Friday's IPO by Rocket Fuel (FUEL), which saw the shares spike from its $29 offering price to a high of $62.50 and a strong, $56.10 close, may mark a shift in enthusiasm around advertising-technology companies. This could signal opportunity for investors.
Rocket Fuel is a technology company that has developed an artificial-intelligence (AI) based automated, decision-making platform for online advertising. The company's "programmatic" platform enables customers to buy online media in "real time" through digital advertising exchanges. It also allows real time targeting to get the right ad in front of the right person in real time. Based on Friday's close, the Redwood City, California-based company has a market capitalization approaching $2 Billion. For the years ended December 31, 2010, 2011 and 2012, its revenues were $16.5 million, $44.7 million and $106.6 million, respectively, and for the six months ended June 30, 2012 and 2013, its revenues were $39.6 million and $92.6 million, respectively.
Executives on Rocket Fuel's IPO road show successfully told the story about the effectiveness and scalability of their programmatic, real-time bidding (RTB) platform. Programmatic refers to buying and selling done on a real-time basis using data-driven rules and algorithms to automate the process of identifying and targeting relevant audiences. Platforms such as Rocket Fuel's allow for advertising inventory to be bought and sold on an impression-by-impression basis. According to market research firm IDC, RTB is expanding faster than any other segment of the digital advertising industry, with total RTB sales increasing from approximately $3 billion in 2012 to approximately $14 billion in 2016.
According to market research firm eMarketer, the worldwide digital advertising market will exceed $118 Billion dollars this year, and is expected to surpass $163 Billion by 2016.

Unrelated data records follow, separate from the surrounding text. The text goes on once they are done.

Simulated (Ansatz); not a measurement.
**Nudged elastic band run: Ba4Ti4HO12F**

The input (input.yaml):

Other companies in the space include Tremor Video (TRMR), which went public in late June @ $10, stumbled nearly 40% shortly after its IPO, but has been on a tear since mid-August and traded north of $11 this past week before closing the week @ $9.80. YuMe (YUME), which is also based in Redwood City, CA, and went public in August @ $9/share, closed Friday @ $10.88, is also a video-centric ad-tech play. Tremor, which is headquartered in New York, has market cap is in the $500MM range and YuMe's is roughly $350MM. Mobile ad network Millennial Media (MM), which went public in March 2012 at $13, doubled out of the gate and has dropped to under $8 today, which still represents a market cap north of $600MM.
Consolidation in the industry has begun. In the mobile space, Millennial recently agreed to acquire JumpTap for over $200MM and Twitter announced a $350MM acquisition of Mopub. In the online video segment, AOL, Inc. (AOL) is acquiring Adap.tv for $405MM.
Two speculative stocks which may be takeover targets in this market include Mimvi, Inc. (MIMV.OB), with only a $10MM valuation, and Hipcricket (OTCQB:HIPP), at about $70MM. Mimvi, which acquired multi-channel, Supply-Side Platform (SSP), Adaptive Media in July, announced last week that it will change its corporate name. The Irvine, CA-based company partners with mobile app developers, video content providers and website owners who have a supply of ad inventory and puts this inventory into its platform to be matched with advertisers. Hipcricket (OTCQB:HIPP) was recently profiled in this Seeking Alpha article, Hipcricket: A Hidden Gem In The World Of Mobile Advertising, after its partnership announcements with Google (GOOG) and Mondelez (MDLZ).
Some other growing companies in the space include PubMatic, Rubicon Project, and OpenX, but all three of these are privately-held. And NetShelter was acquired in May by Ziff Davis, which is a subsidiary of j2 Global (JCOM).
As witnessed by the Rocket Fuel IPO lift off on Friday, the ad-tech space is red hot. Some of the relatively new IPOs in the industry have certainly benefited from the renewed interest and will be interesting to watch as acquirers of smaller players or potential takeover candidates, themselves.